It would be interesting to think about what set of tools gives 80% of the plain text benefit. Is it cat? grep? wc? API?. Most programming languages I know of can read a text file and turn it into a string, that's nice. The benefit of this analysis would be that when developing a binary protocol, it will be evident the support tools that need to be developed to provide plenty of value.
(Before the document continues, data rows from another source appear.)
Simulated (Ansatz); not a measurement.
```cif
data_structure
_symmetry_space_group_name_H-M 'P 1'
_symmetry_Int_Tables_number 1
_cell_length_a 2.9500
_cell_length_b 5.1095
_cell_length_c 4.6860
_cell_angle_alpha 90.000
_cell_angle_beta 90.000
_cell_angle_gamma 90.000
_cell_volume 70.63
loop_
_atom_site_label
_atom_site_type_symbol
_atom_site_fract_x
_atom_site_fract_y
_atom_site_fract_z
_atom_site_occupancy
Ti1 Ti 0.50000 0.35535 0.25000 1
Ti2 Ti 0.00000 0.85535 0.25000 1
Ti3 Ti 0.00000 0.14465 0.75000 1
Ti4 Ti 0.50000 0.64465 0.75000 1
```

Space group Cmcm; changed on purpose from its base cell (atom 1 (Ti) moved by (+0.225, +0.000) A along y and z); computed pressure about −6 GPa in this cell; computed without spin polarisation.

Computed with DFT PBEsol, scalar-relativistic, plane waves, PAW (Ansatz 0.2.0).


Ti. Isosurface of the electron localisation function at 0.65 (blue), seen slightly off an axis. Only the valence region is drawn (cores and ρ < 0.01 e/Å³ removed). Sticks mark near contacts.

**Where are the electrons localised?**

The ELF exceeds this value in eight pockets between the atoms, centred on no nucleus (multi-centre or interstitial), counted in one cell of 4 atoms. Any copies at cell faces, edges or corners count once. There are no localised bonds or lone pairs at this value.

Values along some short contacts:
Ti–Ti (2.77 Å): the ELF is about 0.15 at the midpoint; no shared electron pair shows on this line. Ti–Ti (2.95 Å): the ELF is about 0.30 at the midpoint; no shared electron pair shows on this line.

I'm not afraid of binary protocols as long as there is tooling to interact with the data. And if those tools are available, I prefer binary protocols for it's efficiency.

CivBase · on Feb 25, 2021

> There is nothing inherently human readable about plain text. It's still unreadable bits, just like any other binary protocol. The benefits of plain text are the ubiquitous tools that allow us to interact with the format.

You seem to have glossed over my whole point about how the ubiquity of text is what drives good tooling for it, not the other way around. Text is not a technology created for computers. It has been a ubiquitous information protocol for millennia.

> I'm not afraid of binary protocols as long as there is tooling to interact with the data. And if those tools are available, I prefer binary protocols for it's efficiency.

I'm not afraid of binary protocols either and there are good reasons to use them. The most common reason is that they can be purpose-built to support much greater information density. However, purpose-built protocols require purpose-built tools and are, by their very nature, limited in application. Therefore, purpose-built protocols will never be as well supported as general-purpose protocols like text.

That isn't to say that purpose-built protocols are never supported well enough to be preferable over text. Images, audio, video, databases, programs, and many other types of information are usually stored in well-supported, purpose-built, binary protocols.

divbzero · on Feb 25, 2021

> I'm not afraid of binary protocols as long as there is tooling to interact with the data.

I agree with this premise but would also note how long it takes for such tooling to become widespread. Even UTF-8 took awhile to become universal — I recall fiddling with it on the command line as recently as Windows 7 (code page 1252 and the like).

kybernetikos · on Feb 25, 2021

> It would be interesting to think about what set of tools gives 80% of the plain text benefit.

My experience with binary protocols is that one of the first tools you write is one that converts it to a text format, and you then receive nearly 100% of the plain text benefit, as long as you can use that tool.

gambler · on Feb 25, 2021

ASCII has a built-in markup language and a processing control protocol that most people aren't even aware of and most tools out there don't support. This is significant. Look at the parts that are used and parts that aren't. What is the difference between them?

colejohnson66 · on Feb 25, 2021

I think the big reason the ASCII C0 characters never took off was because you can’t see or type them.[a] If I’m writing a spreadsheet by hand (like CSV/TSV), I have dedicated keys for the separators (comma and tab keys). I don’t have those for the C0 ones. I don’t even think there’s Alt-### codes for them.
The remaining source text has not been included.